No family planning among those who need most
Fertility rate ranks Pakistan in top ten populous countries
ISLAMABAD: “Though it is hard for me to feed my 8 children full meals a day and send all to school but still I have no family planning thoughts as children are born with their fate and food,” said Qadir Khan, a labourer living in a slum of Islamabad.
Qadir is among millions of Pakistanis who think alike and continue raising population as our planners reportedly do not target majority of them being gypsies and the poor who do not seem on their policy radar. Demographers believe that with population growth rate (PGR) of 2.3%, Pakistan’s total fertility rate (TFR) at 4.0 in 2009 (the average number of children born by a woman over her lifetime) seems substantially higher than the global average (2.6)and ranks Pakistan in top ten countries facing population explosion that off tracks it on development index.

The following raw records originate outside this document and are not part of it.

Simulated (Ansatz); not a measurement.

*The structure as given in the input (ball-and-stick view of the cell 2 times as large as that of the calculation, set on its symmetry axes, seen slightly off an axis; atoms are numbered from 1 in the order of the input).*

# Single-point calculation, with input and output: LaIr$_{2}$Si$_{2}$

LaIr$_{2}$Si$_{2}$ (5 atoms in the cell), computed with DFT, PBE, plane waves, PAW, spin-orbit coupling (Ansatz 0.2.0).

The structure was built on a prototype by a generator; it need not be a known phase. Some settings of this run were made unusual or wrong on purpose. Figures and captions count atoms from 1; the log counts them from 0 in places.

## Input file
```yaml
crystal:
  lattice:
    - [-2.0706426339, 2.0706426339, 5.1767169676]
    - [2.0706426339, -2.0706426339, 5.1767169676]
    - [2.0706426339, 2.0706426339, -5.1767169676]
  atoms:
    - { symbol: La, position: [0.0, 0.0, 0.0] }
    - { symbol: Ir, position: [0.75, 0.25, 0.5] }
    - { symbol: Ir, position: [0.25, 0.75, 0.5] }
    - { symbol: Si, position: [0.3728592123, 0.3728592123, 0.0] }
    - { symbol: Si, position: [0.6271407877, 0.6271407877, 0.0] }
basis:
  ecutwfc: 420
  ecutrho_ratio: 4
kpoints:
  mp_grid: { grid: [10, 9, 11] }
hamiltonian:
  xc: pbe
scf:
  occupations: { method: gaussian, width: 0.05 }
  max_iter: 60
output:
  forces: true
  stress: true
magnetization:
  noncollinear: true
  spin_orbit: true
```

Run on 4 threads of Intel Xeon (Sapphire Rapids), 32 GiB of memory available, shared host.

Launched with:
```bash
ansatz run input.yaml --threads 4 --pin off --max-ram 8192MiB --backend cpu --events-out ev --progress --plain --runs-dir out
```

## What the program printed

Population Reference Bureau (PRB) estimates that with the existing PGR and TFR, Pakistan population will cross 335 million in 2050, a projected increase of 85% from 2009 levels, from the existing over 180 million (mid 2009). According to UNCEF, 32% of girls are married before 18 years of age and that too with higher fertility rate while PRB estimates that only 30% married women use contraceptives and 22% married women use modern contraceptives. Use of contraceptives by men is reportedly less than women.
Various studies suggest that mostly those who hail from middle or rich class use contraceptives though their resources allow them to have more children with quality of life but they prefer to have smaller families. Whereas, Qadir Khan and millions of other poor and gypsies like him, who badly need to control size of their families, do not even think about it. Either they do not have access to contraceptives and information on family planning or they do not want to use contraceptives due to their beliefs and myths.
INFN survey found that gypsies, slum dwellers and other marginalized and the poor do not have knowledge or access to contraceptives as they have not even sufficiently been considered as a target group for population planning and contraceptive awareness by authorities and campaigners.
The situation seems even the worst in federal capital’s slum areas where dozens of children are seen roaming without clothing and meals, health and education and childhood pleasures as neither their parents nor government have any plans to provide these children food and other basic necessitates. The poor parents think they have been born with their fate while the civic and government bodies even do not consider them as citizens who need to be counted in any planning process.
Qadir Khan, 55, is a street vendor, hailing from Peshawar and currently living in a slum of Islamabad. He sells corn cobs and with his meagre income, he hardly can feed family of 10, eight of them children.
When asked by INFN why does not he opt for family planning when he cannot feed children, he replied: “Family planning is meaningless. God creates us and He is responsible to provide us with food and other necessities of life.” He said his elder son Azizullah, 15, works at an auto workshop while his other sons ranging between age from 5 to 13 years, are studying in school in different classes. One of his sons always works with him.
“My elder son had to leave school as he could not afford expenses of his education. Now he is working in a workshop,” said Qadir Khan but he did not agree to family planning, saying he cannot control if more children are born.
His son Azizullah could not go to school because of his father’s thinking of not controlling the quantity of children rather compromising the quality of children.
“Even after years long family planning campaigning, Qadir Khans and similar other people will continue with population explosion until our planners go for extensive behaviour change communications and campaigns with those communities who need family planning information and methods most,” said Rashida Latif, a demographer and researcher. She suggested that tribal and community leaders and religious personalities need to be involved in such aggressive campaigning otherwise we cannot meet any single development target.